Theorem: Let $X$ be a Hausdorff ($\ast$) topological space, $T:X\to X$ be a continuous self-map. Then

1. If $\mathcal{D}(T)$ contains a non-isolated point ($\dagger$), then $T$ is topologically transitive.
2. If $T$ is topologically transitive, and $X$ is second countable (= its topology has a countable base) ($\dagger\dagger$) and Baire (= intersection of countably many open dense subsets is dense), then $\mathcal{D}(T)$ is a dense $G_\delta$.

Proof: (1) Let $x^\ast\in \mathcal{D}(T)$ be non-isolated. Then any open neighborhood of $x^\ast$ must contain points other than $x^\ast$. Let $U\in\mathcal{T}(X)^\ast$. We claim that $N^T(\{x^\ast\}\to U)$ is infinite. Indeed, by the density of the orbit of $x^\ast$, there is an $n_1\in N^T(\{x^\ast\}\to U)$; whence $T^{-n_1}(U)$ is an open neighborhood of $x^\ast$. Since $x^\ast$ is not isolated (and singletons are closed) $T^{-n_1}(U)\setminus\{x^\ast\}$ is also nonempty open. Using the density again there is an $m_1\in\mathbb{Z}_{\geq0}$ such that $T^{m_1}(x^\ast)\in T^{-n_1}(U)\setminus\{x^\ast\}$; thus by construction $T^{n_2}(x^\ast)\in U$ for $n_2=n_1+m_1>n_1\geq 0$, i.e. $n_2\in N^T(\{x^\ast\}\to U)\cap \mathbb{Z}_{\geq1}$. By induction $N^T(\{x^\ast\}\to U)$ is infinite; that is, the orbit of $x^\ast$ hits $U$ infinitely many times.

Now let $U,V\in\mathcal{T}(X)^\ast$ and pick $a\in N^T(\{x^\ast\}\to U)$ and $b\in N^T(\{x^\ast\}\to V)\cap \mathbb{Z}_{>a}$ (such an $a$ exists by assumption and such a $b$ exists because $N^T(\{x^\ast\}\to V)$ is infinite). Then $b-a\in N^T(U\to V)\cap \mathbb{Z}_{\geq1}$.

(2) Let $U_\bullet:\mathbb{Z}_{\geq1}\to\mathcal{T}(X)^\ast$ be an ordered base for the topology of $X$. Then we have:

$$\mathcal{D}(T)=\bigcap_{m\in\mathbb{Z}_{\geq1}}\bigcup_{n\in\mathbb{Z}_{\geq0}} T^{-n}(U_m).$$

By topological transitivity, $\bigcup_{n\in\mathbb{Z}_{\geq0}} T^{-n}(U_m)$ is dense for any $m\in\mathbb{Z}_{\geq1}$; any such set is also open. Since $X$ is Baire, $\mathcal{D}(T)$ is dense; it's also $G_\delta$ by construction.

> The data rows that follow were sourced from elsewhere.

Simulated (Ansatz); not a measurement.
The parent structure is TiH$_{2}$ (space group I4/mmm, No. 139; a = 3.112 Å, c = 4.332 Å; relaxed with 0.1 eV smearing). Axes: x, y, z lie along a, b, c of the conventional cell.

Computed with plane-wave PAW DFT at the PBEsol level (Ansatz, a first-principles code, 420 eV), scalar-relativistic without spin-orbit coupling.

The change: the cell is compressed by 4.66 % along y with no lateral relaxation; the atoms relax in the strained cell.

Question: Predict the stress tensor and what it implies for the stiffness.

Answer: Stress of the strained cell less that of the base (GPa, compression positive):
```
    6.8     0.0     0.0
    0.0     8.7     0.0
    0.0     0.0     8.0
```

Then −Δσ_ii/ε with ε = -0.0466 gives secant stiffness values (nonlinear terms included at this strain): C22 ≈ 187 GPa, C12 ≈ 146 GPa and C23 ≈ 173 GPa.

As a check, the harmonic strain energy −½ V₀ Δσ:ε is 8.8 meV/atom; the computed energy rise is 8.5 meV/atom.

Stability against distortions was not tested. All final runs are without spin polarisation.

($\ast$) Singletons being closed is enough, i.e. $T_1$.

($\dagger$) This is needed, e.g. consider $T:\mathbb{Z}_{\geq0}\to \mathbb{Z}_{\geq0}, x\mapsto x+1$; which is not topologically transitive (one can't go back) but $\mathcal{D}(T)=\{0\}\neq\emptyset$.

($\dagger\dagger$) Note that this is a priori stronger than separability.

Finally, to compare, note that in FShrike's example $X=[0,1]\cap\mathbb{Q}$ is not a Baire space (let alone completeness; also see Example of a Baire metric space which is not completely metrizable).